I called NECG this afternoon. Their masterpiece base will work. Only uses one screw but would cover the other. The masterpiece base can only use the insert it comes with because it’s more adjustable than the standard model. Problem now is that I broke t10 torx bit off in the 2nd screw trying to remove it. I may have to leave it be or decide if I want to attempt grinding a notch in the screw. Would be tough without damaging the ruger base.
I know this thread is a little old but for future reference… here’s how I get around Rugers arbitrary customer service rules concerning parts that your rifle didn’t come with. Find a NIB rifle that came factory with the parts you want for sale online with actual photos and get the SN. When you call Ruger they will ask the model and SN give them the info you gathered. I usually just tell them I’m rebarreling my rifle and they don’t ask anymore questions. I’ve gotten several complete sets of sights this way , and they’re pretty cheap I’ll add. I think a complete banded front sight and rear base with all the plungers screws and inserts is only about $85 with shipping.
 
A couple suggestions. If you can drill the head off the screw that is tight that could work, then lift the base off over the screw shank. It will be harder to drill the head off though if the broken piece of torx bit is still in the screw head. Generally though, a torx or allen screw is easy to drill out, removing the head because the drill bit already has a centered hole to start in. You do not need a drill bit the full diameter of the head, just a bit that is larger than the screw shank.

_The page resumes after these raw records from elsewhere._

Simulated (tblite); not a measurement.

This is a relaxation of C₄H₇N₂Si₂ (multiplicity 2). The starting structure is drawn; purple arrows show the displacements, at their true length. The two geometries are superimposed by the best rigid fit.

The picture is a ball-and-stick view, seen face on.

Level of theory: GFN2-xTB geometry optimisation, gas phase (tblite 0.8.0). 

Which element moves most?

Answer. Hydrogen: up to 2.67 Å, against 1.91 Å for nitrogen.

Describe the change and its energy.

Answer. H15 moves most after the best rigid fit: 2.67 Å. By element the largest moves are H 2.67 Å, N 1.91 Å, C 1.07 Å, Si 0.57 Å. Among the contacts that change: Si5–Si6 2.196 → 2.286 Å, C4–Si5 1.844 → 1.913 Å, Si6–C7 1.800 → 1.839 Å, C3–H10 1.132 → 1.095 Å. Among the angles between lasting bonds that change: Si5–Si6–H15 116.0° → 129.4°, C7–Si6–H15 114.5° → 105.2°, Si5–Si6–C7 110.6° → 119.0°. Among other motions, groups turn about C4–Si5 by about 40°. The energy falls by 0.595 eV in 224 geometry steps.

I replaced the rear sight base on my Zastava mauser with a NECG rear sight base. The factory base had two screws, as you mentioned the NECG rear base attaches with one screw. What I did, and it is most likely overkill, is used two screws to attach the NECG base. The second screw I cut the head off, threaded the shank in the tapped hole in barrel, and drilled a blind hole from the bottom of the base for the second screw. I filled the blind hole in base with a good epoxy, then set it on the screw shank, before tightening the first screw through the hole in NECG base. So my rear base is held on by two screws, one which is conventional with a head, and the second headless but with threaded shank set in epoxy in the blind hole in base. That sucker is not coming off without heat and a lot of effort, and that's the way I want it. I have no plans of ever going back to the factory sight.

EDIT: Just saw this is an older thread. Hope you already got it figured out.
 
Have you thought about one of the NECG ghost ring rear sights that fit the rear scope mount base?